Television Dreams

I grew up outside of Elmira, Ontario an area known for its old order mennonites. Old order mennonites are much like the Amish and reject 20th and 21st century technology. They get around by horse and buggy, have no electricity in their homes, and their churches are called meeting houses.

I went to school with some of them. The males leave school at 12 years old when they are considered to be of prime working age to work on the farm. Most of the females leave at the end of grade 8.

As non old order mennonites, we laughed at this rejection of technology and culture. If I were a boy, I would always have worn dark trousers with suspenders and a white shirt with a dark jacket and possibly a straw hat. All the girls wore flower print dresses and had their hair down in two braids, one for each side of their head.

But our culture was different. We could do anything we wanted with technology the height of which seemed to be television and the telephone. Sure there were things like answering machines but only Jim Rockford had one of those. And at the end of the seventies, video arcades were just starting. But television ruled supreme as the dominating technology that whiled away more hours than anything else.
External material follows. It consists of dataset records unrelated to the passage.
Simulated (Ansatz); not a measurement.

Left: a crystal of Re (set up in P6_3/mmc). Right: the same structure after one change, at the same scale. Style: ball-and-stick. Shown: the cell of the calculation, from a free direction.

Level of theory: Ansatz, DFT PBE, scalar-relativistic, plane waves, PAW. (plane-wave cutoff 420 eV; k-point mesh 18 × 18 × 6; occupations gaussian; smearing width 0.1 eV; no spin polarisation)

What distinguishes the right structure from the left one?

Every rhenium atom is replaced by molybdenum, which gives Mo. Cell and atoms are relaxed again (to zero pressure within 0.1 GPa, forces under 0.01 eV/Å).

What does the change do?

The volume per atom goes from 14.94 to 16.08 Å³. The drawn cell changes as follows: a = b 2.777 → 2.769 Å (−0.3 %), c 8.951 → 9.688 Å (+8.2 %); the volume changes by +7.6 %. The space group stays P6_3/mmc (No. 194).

So we laughed at the mennonites who didn’t have this window on the world and were stuck with only toys and games from the 1800s.

Television showed us many things but a lot of shows passed by us almost unknown. There had to be a hook that got to us somehow. Stalwarts like Happy Days and Little House on the Prairie entranced us. Who wouldn’t want to be the Fonz, able to fix anything with the proper hit of the jukebox or motorcycle.

And we loved following the adventures of Laura Ingalls in her twin braids hung down with her flower print dresses. People from that time used to get around by horse and buggy and that too was a draw. She must have lived in a finer time because she had adventures every week.

It was fascinating watching these kids who would use only toys and games from the 1800s. Despite all our technology, we couldn’t help but dreaming about colonizing the American prairies.

How could we explain this all to our friends, the old order mennonites? Having never watched Little House on the Prairie or any television for that matter, how could they understand? I imagine that the suspension of disbelief for this show might have been too much for them.